Interview: vzpkg2 and pkg-cacher creator Robert Nelson


Robert Nelson seems to have come out of nowhere with an update to vzpkg. Before we get started let me briefly review what vzpkg is.

An OS Template is what OpenVZ uses as install media so you may install a Linux distribution into a container... since you cannot use a traditional CD-ROM / DVD nor .iso disk image. An OS Template is a .tar.gz file that represents a somewhat stripped down version of an installed Linux distribution as you would find it installed on a disk filesystem. So, if you want to create a CentOS 5.2 i386 container, you need to find an CentOS 5.2 i386 OS Template.

There are a number of recipes on the OpenVZ wiki for building OS Templates for various Linux distributions but the general process takes several steps and is quite a bit of work. Any tool that can simplify the creation (and updating) of an OS Template is a welcome addition. OpenVZ comes with vzpkgcache (part of the vzpkg package) which is designed to facilitate OS Template creation for Red Hat based distributions.

In order to use vzpkg you also have to have a metadata package for the target distribution. A metadata package basically specifies a few pieces of required information: 1) what distribution, version, and architecture 2) where to find package repositories, 3) what packages to install, and 4) any dummy packages.

What is a dummy package? There are a few stock distribution packages that are either problematic for a container or aren't used by a container at all. Replacing such packages with dummy packages does two things: 1) satisfies package dependency requirements, and 2) frees up disk space that the real package would have consumed. There are only a small handful of dummy packages and the vast majority of packages used to build an OS Template come from the package repositories provided by the distribution. The two most common examples of dummy packages are the kernel package and the dev / udev package. Since containers do not run a kernel of there own (in OS Virtualization there is a single kernel on the host node) installing a kernel package inside of container would be a waste of disk space. Devices are handled a little differently inside of containers so the dev / udev package requires a bit of customization and a dummy package is used rather than the stock distro package.

One drawback of the existing vzpkg offered by the OpenVZ Project is that there are only a small handful of metadata packages so the number of OS Templates you can build is quite limited.

Who is Robert Nelson?

ML: Please tell me a little bit about yourself. Where are you from (originally and now)? What is your educational background? What are your hobbies? What is your family status (married, kids?)? What do you do for a living?

Robert: I was born in Burnaby, British Columbia, Canada. Burnaby is a suburb of Vancouver where Expo '86 was held. I spent most of my life living in various cities all across Canada. In 1992 I moved to Seattle, Washington in the United States to work at Microsoft. In 2004 I retired from Microsoft and currently live in Bellevue, Washington a few miles from the Microsoft Campus. My partner of 8 years and I don't have any children but we have two miniature Dachshunds that think they are our children.

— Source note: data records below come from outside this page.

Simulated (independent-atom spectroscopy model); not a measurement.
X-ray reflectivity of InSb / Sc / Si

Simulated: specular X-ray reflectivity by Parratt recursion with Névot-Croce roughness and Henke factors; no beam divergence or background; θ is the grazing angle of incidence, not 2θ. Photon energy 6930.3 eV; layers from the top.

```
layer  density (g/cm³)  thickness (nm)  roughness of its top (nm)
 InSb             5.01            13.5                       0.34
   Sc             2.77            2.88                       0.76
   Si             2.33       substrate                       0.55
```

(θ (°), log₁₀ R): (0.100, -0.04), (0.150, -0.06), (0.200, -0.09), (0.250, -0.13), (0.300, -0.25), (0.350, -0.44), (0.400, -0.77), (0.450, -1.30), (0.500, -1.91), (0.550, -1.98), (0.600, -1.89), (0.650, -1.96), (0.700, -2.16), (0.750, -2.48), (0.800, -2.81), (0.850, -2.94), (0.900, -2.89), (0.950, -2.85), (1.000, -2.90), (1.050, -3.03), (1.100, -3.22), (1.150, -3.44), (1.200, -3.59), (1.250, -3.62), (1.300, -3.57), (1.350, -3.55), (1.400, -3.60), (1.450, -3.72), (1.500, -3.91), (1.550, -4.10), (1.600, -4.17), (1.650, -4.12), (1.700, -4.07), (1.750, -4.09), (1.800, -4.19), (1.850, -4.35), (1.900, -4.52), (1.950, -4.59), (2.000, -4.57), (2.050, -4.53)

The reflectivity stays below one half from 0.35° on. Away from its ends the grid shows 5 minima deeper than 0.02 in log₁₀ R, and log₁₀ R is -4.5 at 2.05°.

Since retiring I've occupied my time managing my real estate investments and contributing to open-source projects, programming is probably the closest thing I have to a hobby :-). Most of the open-source projects I've been involved with have been directly or indirectly related to my business.

ML: How long have you been programming? What programming languages do you use / prefer? Are there any other software projects you are / have been involved with that you would like to mention?

Robert: I started programming in 1973 when I used to skip high school to sneak off to Simon Fraser University to play with the IBM 370/155 mainframe. I was around so much that they offered me a summer job developing courses using a CAI language they developed as an extension to APL. So my first languages were APL/CAI and CourseWriter III. From there I branched into PL/1 and System 360 Assembler.

Over the years I've learned and programmed in pretty much every programming language ever developed, including some oldies but goodies like Fortran and Cobol (somehow I missed out on Algol). Most of my professional life has been spent programming in C/C++ and various machine languages.

Lately I've been working a lot in Perl, PHP, Python and Shell scripts because they are the primary languages used in open-source projects.

I don't really have any preferences regarding specific programming languages, I believe that they are all just tools to get the job done. Some are better suited for certain jobs than others but they all have strengths and weaknesses.

Ever since I started playing with Actor (a defunct language, like Smalltalk but with a syntax similar to C++ rather than Pascal), I found I prefer object-oriented ones. I find that object-oriented programming is the best way to organize my thoughts and make large projects more manageable. Even when I'm using straight C code I still organize the code as if I was writing C++.

For most of my career I've worked on "system code", operating systems, compilers and device drivers. When I was with Motorola I worked primarily on proprietary and Unix SVR4 minicomputers. At Microsoft I worked on the Interactive TV project, Windows CE and in the Windows NT kernel group on the I/O subsystem and Plug and Play. Since leaving Microsoft I've worked mainly on Linux. I avoid a religious attachment to any platform, I feel that, like programming languages, each has its own strengths and weaknesses. Sometimes I think that the acolytes on all sides must be compensating for some physical shortcoming of their own. :-)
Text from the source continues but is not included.